Letter: Tax increase is bad policy
Following a nearly nine-hour debate on the Minnesota House floor, the House Democratic majority approved a $2.7 billion tax increase proposal that impacts every Minnesotan. All Republicans and a few Democrats voted to oppose the measure.
The majority wants to increase state spending by $4 billion, or more than 10 percent, in the next two years, and this bill is part of how hardworking taxpayers will cover the bill. Minnesotans in every income level are going to feel the effects from this proposal.
Business owners will be hardest hit through taxes on their income, as the House plan makes Minnesota the state with the second-highest income tax rate. But lower income-filers will also pay more, as it lowers income levels at which the 7.05 percent and 7.85 percent rates take effect.

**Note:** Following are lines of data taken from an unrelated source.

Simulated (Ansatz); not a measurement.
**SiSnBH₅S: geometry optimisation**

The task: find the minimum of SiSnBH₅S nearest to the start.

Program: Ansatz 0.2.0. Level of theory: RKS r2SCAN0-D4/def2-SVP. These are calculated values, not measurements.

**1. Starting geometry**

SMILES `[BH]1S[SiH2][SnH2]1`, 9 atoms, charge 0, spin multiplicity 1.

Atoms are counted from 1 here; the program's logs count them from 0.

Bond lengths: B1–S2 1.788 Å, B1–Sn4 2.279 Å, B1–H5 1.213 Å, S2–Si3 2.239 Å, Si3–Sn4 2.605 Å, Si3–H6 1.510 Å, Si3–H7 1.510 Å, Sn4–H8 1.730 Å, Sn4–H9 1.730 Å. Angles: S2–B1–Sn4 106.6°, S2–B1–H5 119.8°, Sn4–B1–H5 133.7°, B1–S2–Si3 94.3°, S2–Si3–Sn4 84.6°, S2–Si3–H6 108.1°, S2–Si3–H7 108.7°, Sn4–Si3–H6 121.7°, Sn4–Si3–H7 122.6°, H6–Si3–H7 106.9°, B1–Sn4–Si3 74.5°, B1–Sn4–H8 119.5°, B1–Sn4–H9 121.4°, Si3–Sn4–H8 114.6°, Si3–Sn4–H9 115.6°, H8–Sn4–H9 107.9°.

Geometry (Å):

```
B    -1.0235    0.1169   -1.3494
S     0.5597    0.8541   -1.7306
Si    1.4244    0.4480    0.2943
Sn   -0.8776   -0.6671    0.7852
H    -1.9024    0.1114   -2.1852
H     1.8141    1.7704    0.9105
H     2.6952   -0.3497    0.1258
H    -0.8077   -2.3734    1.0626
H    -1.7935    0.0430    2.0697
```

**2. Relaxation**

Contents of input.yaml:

Essentially, this means even if you make between $21,650 and $79,730 a year now, you could pay $65 more per year in taxes than current rates.
The proposal would also increase the cigarette tax from 48 cents to $2.83 a pack, and force a 50 percent increase in the alcohol tax. All Internet purchases would be subject to the sales tax, as would all sports memorabilia.
Raising taxes and fees by $3 billion while cutting only health and human services by $150 million is not a balanced approach. Had we chosen to continue living within our means and focused on getting people back to work, we would have seen a nearly $800 million surplus in our next budget cycle. But if we add $4 billion in new, permanent spending, I fear more budget deficits may be in our future.
State government bill passes House: By a vote of 73-56, the Minnesota House approved its omnibus state government finance package, which would appropriate $921 million to 28 state agencies and boards and give one percent compensation increases to employees in those agencies. Several positive reforms and spending proposals for Minnesota's veterans are unfortunately overshadowed in this bill by changes in public policy oversight.
K-12 budget passes House: The House on Tuesday passed the largest portion of the state budget, which funds K-12 education for the next two years. The spending total is $15.7 billion, a two-year increase of $227 million over the current level, with $209 more per pupil by the end of the next biennium. It also provides $50 million over two years for preschool and daycare scholarships for children from lower-income families. The latter is an extension of a bipartisan initiative we piloted in 2011.
Governor requests disaster declaration for southwestern Minnesota: On Friday, Governor Mark Dayton signed a letter to President Obama requesting the President declare a major disaster for the State of Minnesota as a result of a winter storm beginning April 9 and concluding April 11. I'd like to thank the governor for his swift response and attention.